Child’s Play?

But only for the lucky ones. Does your local playground do enough to welcome children with a disability?




Every day children are born, who through absolutely no fault of their own have or acquire a disability that sets them apart from the able-bodied majority. This is an unfortunate reality that children with a disability and their families/care-givers have to deal with on a daily basis, and for the rest of their lives. Coping with additional needs and different abilities requires courage, strength, resilience and most of all, love. Parents and families with a child with a disability fight for every ounce of equality and access, but does society help, ignore or hinder them?


When it comes to the physical and social benefits of outdoor exercise/play, children with a disability benefit as much, if not more than able-bodied kids! So municipal playgrounds should cater for the entire community regardless of ability, right? Unfortunately this is often not the case, as you will see from our local example.

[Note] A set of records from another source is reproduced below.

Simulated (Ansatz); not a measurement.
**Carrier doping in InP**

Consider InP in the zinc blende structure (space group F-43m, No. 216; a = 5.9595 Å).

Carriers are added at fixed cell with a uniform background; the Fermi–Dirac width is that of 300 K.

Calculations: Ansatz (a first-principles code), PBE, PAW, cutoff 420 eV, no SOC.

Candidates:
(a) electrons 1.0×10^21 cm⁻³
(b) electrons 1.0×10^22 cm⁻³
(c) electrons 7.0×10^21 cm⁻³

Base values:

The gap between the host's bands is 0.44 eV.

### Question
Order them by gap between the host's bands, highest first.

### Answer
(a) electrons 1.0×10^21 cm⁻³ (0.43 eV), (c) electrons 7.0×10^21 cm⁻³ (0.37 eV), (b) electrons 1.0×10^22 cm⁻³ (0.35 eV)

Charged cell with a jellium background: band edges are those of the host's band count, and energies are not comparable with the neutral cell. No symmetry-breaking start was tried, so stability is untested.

Our community in Radyr has been campaigning for several years now to have our local playground refurbished, as it has been neglected and falling into disrepair for over a decade. Finally, this year Cardiff Council have agreed to bring in some renovations, and the proposed new playground layout is pictured below:





For me, the first thing that stands out is the lack of any attempt to cater for the needs of children with a disability. Where is any thought to facilitating play and exercise for those less able, perhaps in a wheelchair? Cardiff Council are definitely missing a trick with this renovation - much inclusive equipment made by Kompan, their chosen manufacturer, does exist to allow all children and adults with a disability to enjoy the benefits of physical activity outdoors like any other member of the community.



For example:




As our experts, Joshua Reeves and Margaret Manton-Edwards tell us, it is essential that children have access to inclusive recreational equipment....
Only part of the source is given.